Ural Federal University: Scientists Have New Data on the Nearest Planet to the Sun

An international team of planetary scientists from Russia, Finland, and the United States has analyzed for the first time the factors that determine the number of boulders on the surface of the nearest planet to the Sun, Mercury. Boulders are fragments of rock that form as a result of meteorite impacts on the planet’s surface and are located in areas of fresh impact craters hundreds of meters in diameter and wider. Their exact age is difficult to estimate, but the fact that they are deeper compared to heavily degraded craters of similar size indicates that they are relatively young. Description of the research and conclusions from them, the scientists published in the journal Icarus, one of the world’s leading scientific publications dedicated to the study of the solar and other planetary systems.

First, the researchers studied all the images of Mercury’s surface obtained in 2015 during the last phase of missions over it by the Messenger automatic interplanetary station. In 3,000 images, scientists noted only 14 boulders up to 5 meters in size (smaller objects were indistinguishable). Then scientists monitored images of the lunar surface: Mercury is the smallest planet in the solar system, only slightly larger than the Moon, and their surfaces are similar. The resolution of images of the Moon (taken by the Lunar Reconnaissance Orbiter, launched to the Moon in 2009) is much better. Therefore, in order to make a correct comparison with Mercury “portraits” of the Earth’s satellite had to be specially “deteriorated” to the quality of Mercury photos.

“A comparison of the materials led us to the conclusion that boulders occur about 30 times less frequently on Mercury than on the Moon. Of course, this quantitative ratio is not exact. Nevertheless, we can confidently conclude that boulders on Mercury are a much rarer phenomenon than on the Moon,” emphasizes Mikhail Kreslavsky, a researcher at the University of California.
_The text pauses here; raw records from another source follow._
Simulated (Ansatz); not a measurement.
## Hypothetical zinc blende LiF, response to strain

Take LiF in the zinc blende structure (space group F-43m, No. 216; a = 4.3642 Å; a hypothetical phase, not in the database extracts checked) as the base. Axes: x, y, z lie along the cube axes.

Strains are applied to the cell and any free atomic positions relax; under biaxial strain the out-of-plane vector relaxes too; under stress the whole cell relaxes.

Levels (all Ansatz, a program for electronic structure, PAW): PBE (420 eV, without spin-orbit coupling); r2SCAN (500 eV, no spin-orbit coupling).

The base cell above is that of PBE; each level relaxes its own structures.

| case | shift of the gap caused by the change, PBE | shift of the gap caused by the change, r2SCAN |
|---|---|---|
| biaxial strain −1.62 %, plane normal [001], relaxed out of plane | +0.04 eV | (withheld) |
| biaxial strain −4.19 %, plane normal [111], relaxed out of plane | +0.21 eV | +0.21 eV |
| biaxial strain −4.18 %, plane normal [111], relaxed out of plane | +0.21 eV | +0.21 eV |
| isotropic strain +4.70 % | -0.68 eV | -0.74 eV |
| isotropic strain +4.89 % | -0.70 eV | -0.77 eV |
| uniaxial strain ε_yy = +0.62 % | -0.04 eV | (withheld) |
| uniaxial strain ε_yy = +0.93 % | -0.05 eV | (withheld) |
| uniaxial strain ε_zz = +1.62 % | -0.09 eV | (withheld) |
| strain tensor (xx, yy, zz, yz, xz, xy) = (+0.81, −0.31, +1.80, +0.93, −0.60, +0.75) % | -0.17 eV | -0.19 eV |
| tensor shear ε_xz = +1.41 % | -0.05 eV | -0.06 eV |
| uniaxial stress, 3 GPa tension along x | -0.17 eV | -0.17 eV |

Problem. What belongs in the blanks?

The authors of the paper attributed the difference they found to three factors. The first is the micrometeoroid flow to Mercury. Because of the planet’s proximity to the Sun, it is more than 50 times more abundant and 1.5-5.5 times faster than the flow to the Moon. Microscopic particles of interplanetary dust, hitting the Mercurian boulders, grind them like an abrasive material almost 15 times faster than on the Moon.

The second factor is a thicker layer of regolith (loose soil) on Mercury’s surface, a “product” of the same intense micrometeorite flux. Due to the particular thickness of the regolith, space objects of tens of meters in size, when hitting Mercury, are less likely to “traumatize” the planet and knock out of its soil much fewer boulders. The erasure of boulders by microparticles, combined with the effect of thick regolith, may be the main condition explaining the small number of boulders on Mercury, planetary scientists suggest.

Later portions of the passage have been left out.